(Scott Halleran/Getty Images)
(Scott Halleran/Getty Images)

Go Ahead, Open Pandora’s Box

NFL Network host Rich Eisen on Manziel Mania, The Quarterback Whisperer and why he’d never cut it in Santa’s workshop

1. I think the preseason should be two games long, period. I know everyone is now focused on the regular season (as they should be!) but this past preseason was positively dreadful. Perhaps it’s because Twitter now lets us know what’s happening in 7-on-7 training-camp drills and we have more information in real-time than ever before, but it felt as if someone was getting carted off every single day in August. Why not have the preseason start with two teams holding a joint scrimmage in Canton the Sunday after Induction Day, with returning Hall of Famers available to meet fans in the process? Then each team holds two weeks of joint scrimmages before playing two weeks of actual preseason games. I know Tom Brady got dinged—and put hearts in New England throats—due to a hit suffered in a joint practice with Tampa Bay, but it’s still safer than a full-speed contest. Two weeks of preseason would be enough for me—and, from what I hear, enough for talent evaluators, too. If you had a GM fill out on Aug. 1 what he thought his 53-man roster would be come Sept. 1, and then compare the actual final 53-man roster to the initial guesstimate, I bet the lists would be virtually identical. Let’s do this, people.

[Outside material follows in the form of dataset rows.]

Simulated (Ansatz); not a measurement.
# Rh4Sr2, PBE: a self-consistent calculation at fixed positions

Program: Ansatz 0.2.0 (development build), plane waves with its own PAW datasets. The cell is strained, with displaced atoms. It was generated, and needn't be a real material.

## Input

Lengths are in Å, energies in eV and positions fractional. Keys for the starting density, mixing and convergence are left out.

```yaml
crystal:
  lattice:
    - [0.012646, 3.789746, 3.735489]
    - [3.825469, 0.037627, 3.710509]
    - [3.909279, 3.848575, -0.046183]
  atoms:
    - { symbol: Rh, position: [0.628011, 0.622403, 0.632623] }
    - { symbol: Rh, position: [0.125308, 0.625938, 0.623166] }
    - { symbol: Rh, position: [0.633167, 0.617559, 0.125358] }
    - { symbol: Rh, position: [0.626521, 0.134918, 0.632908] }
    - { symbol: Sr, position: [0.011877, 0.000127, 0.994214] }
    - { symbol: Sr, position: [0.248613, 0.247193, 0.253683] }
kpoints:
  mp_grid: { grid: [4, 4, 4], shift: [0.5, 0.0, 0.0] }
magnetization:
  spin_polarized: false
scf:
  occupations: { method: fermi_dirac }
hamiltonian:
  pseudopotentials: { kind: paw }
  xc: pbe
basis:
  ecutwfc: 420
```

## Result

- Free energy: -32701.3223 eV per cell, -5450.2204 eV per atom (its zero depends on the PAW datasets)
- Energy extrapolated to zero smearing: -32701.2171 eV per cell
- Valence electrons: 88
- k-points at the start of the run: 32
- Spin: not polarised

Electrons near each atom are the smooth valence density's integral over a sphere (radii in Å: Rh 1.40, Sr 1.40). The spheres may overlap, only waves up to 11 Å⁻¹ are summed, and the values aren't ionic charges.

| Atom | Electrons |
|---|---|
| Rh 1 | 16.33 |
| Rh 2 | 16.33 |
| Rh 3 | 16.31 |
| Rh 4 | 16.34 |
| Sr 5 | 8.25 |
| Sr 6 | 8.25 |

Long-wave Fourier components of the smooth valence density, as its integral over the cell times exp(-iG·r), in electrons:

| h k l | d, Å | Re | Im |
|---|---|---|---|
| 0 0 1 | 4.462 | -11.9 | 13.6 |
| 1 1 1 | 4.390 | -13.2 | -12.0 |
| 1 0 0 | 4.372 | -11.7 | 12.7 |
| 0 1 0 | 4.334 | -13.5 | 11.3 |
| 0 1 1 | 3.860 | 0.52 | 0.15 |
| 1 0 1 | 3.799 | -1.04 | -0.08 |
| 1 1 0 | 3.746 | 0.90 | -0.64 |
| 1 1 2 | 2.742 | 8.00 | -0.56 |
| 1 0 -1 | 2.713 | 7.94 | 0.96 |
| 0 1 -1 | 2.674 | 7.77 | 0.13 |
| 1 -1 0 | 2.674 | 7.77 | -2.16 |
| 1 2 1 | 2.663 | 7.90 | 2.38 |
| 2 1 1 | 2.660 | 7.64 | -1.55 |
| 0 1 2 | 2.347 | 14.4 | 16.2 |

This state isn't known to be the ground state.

2. I think Von Miller’s suspension is not a Super Bowl-season-killer as many believe it is. Here are the six games Miller is watching like the rest of us: versus Ravens, at Giants, versus Raiders, versus Eagles, at Cowboys, versus Jaguars. Denver could easily wind up 4-2 after that stretch. Last year, the Broncos captured the No. 1 seed in the AFC after starting 2-3. They’ll be fine.

3. I think, come to think of it, I’m taking the Broncos to win the AFC. And let’s say I think the 49ers are winning the NFC again. And let’s say I know you think taking two favorites is an easy way out. But sometimes, especially when predicting a Super Bowl matchup five months in advance, it’s best to not overthink things you think.

4. I think helmet-to-helmet hits should be reviewable. These hits happen so quickly that the resulting 15-yard flags are quintessential drive-killers (or drive-revivers) and refs frequently err on the side of player safety. But there needs to be a competition safety net here, too. If a defender’s helmet hits a shoulder and it wrongly gives the offensive team 15 yards and a first down—and on third down, to boot—shouldn’t that be considered a correctable error under the parameters of replay? Now, if that opens a Pandora’s Box to allow coaches to throw challenge flags just to see if an unflagged helmet-to-helmet actually occurred, then so be it. Let the game last three minutes longer to get it right.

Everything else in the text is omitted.